Currently, Malaysia does not have any regulations in regards to the treatment of farm animals. And I feel that they are very much overlooked by the Malaysian public.

But with the upcoming Animal Welfare Bill, deputy director-general of veterinary services (DVS) Datuk Dr Quaza Nizamuddin says that farms and slaughterhouses will be among the businesses that will have to be licensed.

“There will be specific standards (to receive a licence) at all levels. Those standards will be clear, comprehensive and transparent,” said Dr Nizamuddin.

“At farms, there will be standards on how to rear the animals, how they are kept, and the food and water they must receive.

“At slaughterhouses, there will be standards on how to handle the animal before and during the slaughter, and ensuring that the animals are properly kept and fed.

“If those standards are adhered to, the abuses will be less, because people will be ensuring that those standards are adhered to,” he said.

Dr Nizamuddin said that the Bill promotes animal welfare and their five freedoms.

He explained that animal welfare is important because if they’re in good health, their productivity will increase, which will then garner better profits.

“If they are healthy, we will have better produce that’s safer to eat. We will also have fewer animal deaths. There are so many more advantages that is beneficial to us,” he said.

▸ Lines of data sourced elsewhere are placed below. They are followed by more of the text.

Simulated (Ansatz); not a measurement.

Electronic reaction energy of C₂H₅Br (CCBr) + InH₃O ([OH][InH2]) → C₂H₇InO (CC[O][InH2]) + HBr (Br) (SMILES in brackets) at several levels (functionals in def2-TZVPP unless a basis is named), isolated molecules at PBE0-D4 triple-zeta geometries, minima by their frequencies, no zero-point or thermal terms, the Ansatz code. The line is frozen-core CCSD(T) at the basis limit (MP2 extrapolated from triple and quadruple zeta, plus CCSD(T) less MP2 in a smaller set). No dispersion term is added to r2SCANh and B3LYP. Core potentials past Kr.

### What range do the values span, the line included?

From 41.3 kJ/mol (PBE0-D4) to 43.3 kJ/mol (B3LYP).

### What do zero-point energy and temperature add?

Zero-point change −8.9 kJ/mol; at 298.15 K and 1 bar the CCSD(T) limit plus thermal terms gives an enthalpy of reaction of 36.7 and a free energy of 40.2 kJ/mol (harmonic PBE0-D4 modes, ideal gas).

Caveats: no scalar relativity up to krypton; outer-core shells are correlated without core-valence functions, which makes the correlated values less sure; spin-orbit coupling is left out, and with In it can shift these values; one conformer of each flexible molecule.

To be honest, I never really thought about where my food was coming from. But I am glad that with the upcoming Animal Welfare Bill (that was tabled in the last parliamentary session), Malaysia will be taking a huge step forward in terms of animal welfare.

With the help of the Bill, I hope that the mindsets of Malaysians will slowly start to change. I hope that we will not only take better care of our domestic pets, but also farm animals, working animals and zoo animals. All animals deserve to have their rights upheld!